“Treating Demand Equivalent to Supply in Wholesale Markets: An Opportunity for Customer, Market, and Social Benefits” is one of eight white papers from ESIG’s Aligning Retail Pricing with Grid Needs Task Force. The task force examined ways that retail pricing may be used more widely and more efficiently to allow flexible demand to respond to grid needs as the role of demand becomes increasingly important for the reliability of the grid. It brings together experts in rate design and electricity markets, transmission and distribution planning and operations, consumer advocates, and others to explore current issues, potential solutions, and practical implementation challenges involved in utilizing the flexibility in price-sensitive loads.
All of the white papers can be found here.

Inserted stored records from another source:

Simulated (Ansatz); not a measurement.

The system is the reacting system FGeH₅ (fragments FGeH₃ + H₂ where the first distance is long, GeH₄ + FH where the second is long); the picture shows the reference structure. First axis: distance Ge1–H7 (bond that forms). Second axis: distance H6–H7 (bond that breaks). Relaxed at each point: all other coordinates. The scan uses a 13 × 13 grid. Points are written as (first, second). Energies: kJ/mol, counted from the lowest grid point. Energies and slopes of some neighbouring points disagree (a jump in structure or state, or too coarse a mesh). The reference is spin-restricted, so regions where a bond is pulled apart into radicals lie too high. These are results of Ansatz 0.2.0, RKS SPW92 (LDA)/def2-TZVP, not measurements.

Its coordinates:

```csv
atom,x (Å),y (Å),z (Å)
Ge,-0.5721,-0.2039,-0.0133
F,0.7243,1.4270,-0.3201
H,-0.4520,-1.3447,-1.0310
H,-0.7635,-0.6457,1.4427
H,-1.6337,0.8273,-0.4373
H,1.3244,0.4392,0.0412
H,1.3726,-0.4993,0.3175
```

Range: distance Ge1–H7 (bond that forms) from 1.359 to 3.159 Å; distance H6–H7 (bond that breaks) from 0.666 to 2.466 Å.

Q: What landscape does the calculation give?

A Summary of “Treating Demand Equivalent to Supply in Wholesale Markets: An Opportunity for Customer, Market, and Social Benefits” by Richard O’Neill, Debra Lew and Erik Ela
An elegant approach to aligning demand with grid needs is demand participation in wholesale markets equivalent to supply participation today. This will become more important with the increase in variable renewables, electrification, and new large loads. The transformation of today’s one-sided markets into two-sided markets presents an opportunity to benefit customers, electricity markets, and the overall grid.
In full, active demand participation (bid-in demand), customers have the same rights, requirements, penalties, and privileges as generators. For example, large industrial customers or load-serving entities bid in prices they are willing to pay for quantities of electricity along with their load resources’ operating constraints, participate in the day-ahead and real-time electricity markets, are able to set the price, and are exposed to and hedged by wholesale market prices. These customers can operate according to their day-ahead schedule or can participate in the real-time market and be dispatched based on real- time prices. Not only are these customers incentivized to reduce demand when prices are high and increase demand when prices are low—naturally supporting the grid—but they are precisely dispatched, giving the grid operator more control to balance the system. Large customers already seeking to align demand with certain grid conditions may be the best place to start.